Prohibition test case was from Jamestown

A 1932 test case from Jamestown determined if prohibition had really ended in North Dakota.

JSSP Keith Norman Column Sig

Prohibition ended in 1933 but not with a little confusion and a court case.

As it would turn out, one of the test court cases played out right here in Jamestown.

In the spring of 1933, an arrest was made for an alcohol violation in Jamestown.

This was no ordinary arrest. H.L. Briggs, the Jamestown chief of police, arrested a 50-year-old carpenter by the name of Chris Aipperspach. Aipperspach was accused of possessing two pints of “alleged” beer and accused of trafficking in alcohol.


It was a minor arrest to involve the chief of police which became more interesting when Aipperspach was held in the Stutsman County Jail in lieu of $1,500 bond.

I think all of this was arranged to create a test case for North Dakota’s prohibition laws.

The section of the North Dakota Constitution that had authorized prohibition in the state had been repealed by a vote of the people in November 1932. However, the state laws that provided for the enforcement of prohibition had not been changed.

M.C. Fredericks, a local Jamestown attorney, was representing Aipperspach in this situation. Fredericks filed a writ of habeas corpus asking for a court order for Aipperspach to be released from jail immediately.

In fact, Fredericks had already arranged a hearing on the writ before the North Dakota Supreme Court.

During the hearing, Fredericks argued that if the constitutional mandate for prohibition had been terminated the state laws regarding prohibition must also have been voided.

The North Dakota Supreme Court didn’t agree.

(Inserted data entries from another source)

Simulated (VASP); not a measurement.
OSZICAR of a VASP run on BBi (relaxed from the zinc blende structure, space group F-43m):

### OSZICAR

While the Supreme Court recognized the laws of prohibition in North Dakota may have been created because of the state constitution’s prohibition clause, they were independent and enforceable even if the constitution had been changed.


In other words, alcohol was still against the law in North Dakota.

It took another initiated measure, this one on Sept. 22, 1933, to allow the manufacture and sale of beer in North Dakota. The measure passed by a more than 2-to-1 margin.

North Dakota took two public votes over nearly a year to legalize weak beer. None of this changed the promotion against had liquor.

Hopefully, Aipperspach was released from jail while the changes in law were approved.